Monday, November 5, 2007

What does who want?

Like I said earlier, I cannot personally say whether or not choice theory works. I have not seen it work, but I'm new and I haven't seen a lot of things. However, I am troubled by it because it hinges on the question "What do you want?" Teenagers don't always know what they want. They don't yet have the ability to scrutinize their thoughts and feelings for the truth behind their actions. Also, teenagers who are "at risk" are "at risk" because, for whatever reason, they want bad things. They want to be loved, sure, but they also want to smoke a joint. One is okay the other is destructive. So the answer to the question, "What do you want?" is sometimes simply irrelevant.

1 comment:

I'm a Somebody. said...

I have actually seen this question asked to a whole classroom of students. The question, "What do you want?", was followed by others such as: Why do you want it?; What good will that do you?; How long will that last? etc. The person asking gave them lots of time to sit and think, explore authors, discuss in small groups, and take the first tentative steps of their voices.

Often times, kids have the ability of metacognition, it's just that it takes persistence and belief (i.e. time) for them to pursue it in a classroom full of potential threats (i.e.peers). I have seen kids change to abstract thinking in a couple of days. It is possible.

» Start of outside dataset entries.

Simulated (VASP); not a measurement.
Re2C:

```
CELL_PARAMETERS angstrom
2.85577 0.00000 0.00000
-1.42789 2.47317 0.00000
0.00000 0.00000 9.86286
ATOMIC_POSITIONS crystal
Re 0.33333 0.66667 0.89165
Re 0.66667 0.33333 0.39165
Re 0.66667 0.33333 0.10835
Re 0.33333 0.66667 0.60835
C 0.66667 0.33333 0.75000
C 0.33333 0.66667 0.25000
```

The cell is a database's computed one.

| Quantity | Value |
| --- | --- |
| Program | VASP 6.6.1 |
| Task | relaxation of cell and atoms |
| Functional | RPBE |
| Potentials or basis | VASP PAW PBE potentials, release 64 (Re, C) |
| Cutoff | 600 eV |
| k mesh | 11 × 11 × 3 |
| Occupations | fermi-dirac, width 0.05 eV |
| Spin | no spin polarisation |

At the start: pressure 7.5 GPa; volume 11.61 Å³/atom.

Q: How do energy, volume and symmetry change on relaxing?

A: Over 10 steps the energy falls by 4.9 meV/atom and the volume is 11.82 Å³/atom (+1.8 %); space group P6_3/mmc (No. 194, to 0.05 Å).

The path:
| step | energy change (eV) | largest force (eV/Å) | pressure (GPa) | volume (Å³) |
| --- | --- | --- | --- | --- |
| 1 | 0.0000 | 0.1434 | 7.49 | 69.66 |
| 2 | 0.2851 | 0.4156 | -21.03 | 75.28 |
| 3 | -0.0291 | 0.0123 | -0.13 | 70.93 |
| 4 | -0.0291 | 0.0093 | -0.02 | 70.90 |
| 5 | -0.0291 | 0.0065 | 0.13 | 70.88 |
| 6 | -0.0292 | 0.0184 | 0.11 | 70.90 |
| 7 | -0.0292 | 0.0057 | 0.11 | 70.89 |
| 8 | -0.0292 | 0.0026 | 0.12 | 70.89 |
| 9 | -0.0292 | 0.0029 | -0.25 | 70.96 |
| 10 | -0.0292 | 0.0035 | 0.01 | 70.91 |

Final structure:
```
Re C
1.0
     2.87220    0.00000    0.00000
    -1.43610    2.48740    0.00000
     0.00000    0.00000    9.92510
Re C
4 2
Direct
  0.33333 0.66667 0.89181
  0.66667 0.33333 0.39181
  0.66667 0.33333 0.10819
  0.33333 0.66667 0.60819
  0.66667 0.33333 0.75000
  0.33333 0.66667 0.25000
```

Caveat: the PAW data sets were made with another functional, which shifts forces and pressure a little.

I think with your class, the real risk is not realizing what these kids really need. If they are "at-risk", shouldn't the curriculum address that? I mean, shouldn't the curriculum be about them? If these kids truly don't know what they need, how else could a curriculum really be for them? Obviously, they need to learn about themselves. Why even fight with them to do otherwise? You will just be like every other teacher getting in the way of the real knowledge they have to fight for elsewhere.